I do admit that I have not contributed to this discussion in substantive way. I have not defended my views, but I've already stated why I think in this case the burden of proof is in you. A better way to reading me would be as asking, "So Kees, why do you believe what you do? I'm curious because as a working scientist, like most working scientist; and as an epistemologist, like most epistemologist, it's rare to find someone holding the position you do." I would like to see some arguments for your position out of curiosity. Your view entails that Creationism and Darwinianism are equally rational, and this is curious to me. Maybe you're right, and if so I want to know. I want to be able to change my views. But you give me no reason to.

Furthermore, I don't get the reference to "hiding behind references." I point you towards others because I happen to agree with their views, and I think they've stated the arguments well. So, I'm a wide open book. No hiding here. If you read the philosophers I tell you to and successfully refute them, then you've refuted me. I don't see the same transparency from you. Where's the argument? Where's the rational discourse? In fact, I've even helped you by suggesting some people who have similar views as you: Duhem and van Frassen. However, I think Musgrave (e.g., 1999) has raised good arguments against both, which you can read for yourself and evaluate.
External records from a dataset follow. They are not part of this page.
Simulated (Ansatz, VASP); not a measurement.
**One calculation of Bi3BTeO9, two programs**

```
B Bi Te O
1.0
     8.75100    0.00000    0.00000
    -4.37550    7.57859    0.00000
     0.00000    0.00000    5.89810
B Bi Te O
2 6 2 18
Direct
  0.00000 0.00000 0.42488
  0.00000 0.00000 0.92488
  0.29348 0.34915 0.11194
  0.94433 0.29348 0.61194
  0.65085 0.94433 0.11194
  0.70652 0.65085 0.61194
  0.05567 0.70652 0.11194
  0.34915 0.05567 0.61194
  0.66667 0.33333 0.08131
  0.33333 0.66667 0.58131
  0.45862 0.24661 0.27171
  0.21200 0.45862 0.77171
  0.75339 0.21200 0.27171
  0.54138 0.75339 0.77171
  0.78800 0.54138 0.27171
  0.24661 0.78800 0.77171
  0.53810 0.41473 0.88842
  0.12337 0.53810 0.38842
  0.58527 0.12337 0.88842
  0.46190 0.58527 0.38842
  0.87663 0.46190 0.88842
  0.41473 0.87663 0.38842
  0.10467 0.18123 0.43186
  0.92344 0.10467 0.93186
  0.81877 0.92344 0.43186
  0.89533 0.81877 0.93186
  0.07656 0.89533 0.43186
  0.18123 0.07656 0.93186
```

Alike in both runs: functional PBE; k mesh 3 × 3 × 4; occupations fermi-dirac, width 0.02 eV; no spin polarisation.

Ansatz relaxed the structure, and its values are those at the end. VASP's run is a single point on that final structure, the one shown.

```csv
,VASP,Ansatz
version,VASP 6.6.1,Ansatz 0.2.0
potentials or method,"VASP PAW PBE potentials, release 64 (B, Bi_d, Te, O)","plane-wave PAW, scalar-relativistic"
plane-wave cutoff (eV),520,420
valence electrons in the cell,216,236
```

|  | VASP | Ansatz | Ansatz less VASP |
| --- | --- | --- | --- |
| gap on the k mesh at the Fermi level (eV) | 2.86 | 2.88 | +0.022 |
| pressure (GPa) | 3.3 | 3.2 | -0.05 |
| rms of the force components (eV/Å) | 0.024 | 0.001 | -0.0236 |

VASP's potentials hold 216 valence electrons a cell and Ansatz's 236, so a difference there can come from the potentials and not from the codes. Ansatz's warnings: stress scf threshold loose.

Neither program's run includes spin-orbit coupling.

P.S.: If I have been unclear at any point, please do tell. I'll happily clarify. All I'm asking is what I ask of my students: Provide substantive justification for your views, especially if they are controversial.
post #77 of 85
Quote:
Originally Posted by Kees View Post
I find your use of the word "we" rather presumtuous for someone who has himself made no real contribution to any of this.
You position yourself in an ivory tower, hiding behind references to others and incomprehensible language.
Have fun there.

My professor used to say: If you want to know things for certain, ask a twenty year old. They know everything for certain.
If nothing else you should lay off his language. It's perfectly comprehensible and quite eloquent without being unecessarily wordy all the time.
post #78 of 85
Quote:
Originally Posted by jonathanjong View Post
Ooh, argumentum ad hominem. Very mature. Recall, if you've read what I wrote at all, that I believe that our rational faculties are fallible. I don't think absolute, certain knowledge is possible. Also, "we" refers to working scientists. I am a working scientist, hopefully contributing to the field. Also, I don't think I'm in an ivory tower. Here I am, an academic, discussing epistemology with everyone and anyone who will care to engage in rational discourse. If I were in an ivory tower, I wouldn't care what you think. We'd just let people be as irrational as they like.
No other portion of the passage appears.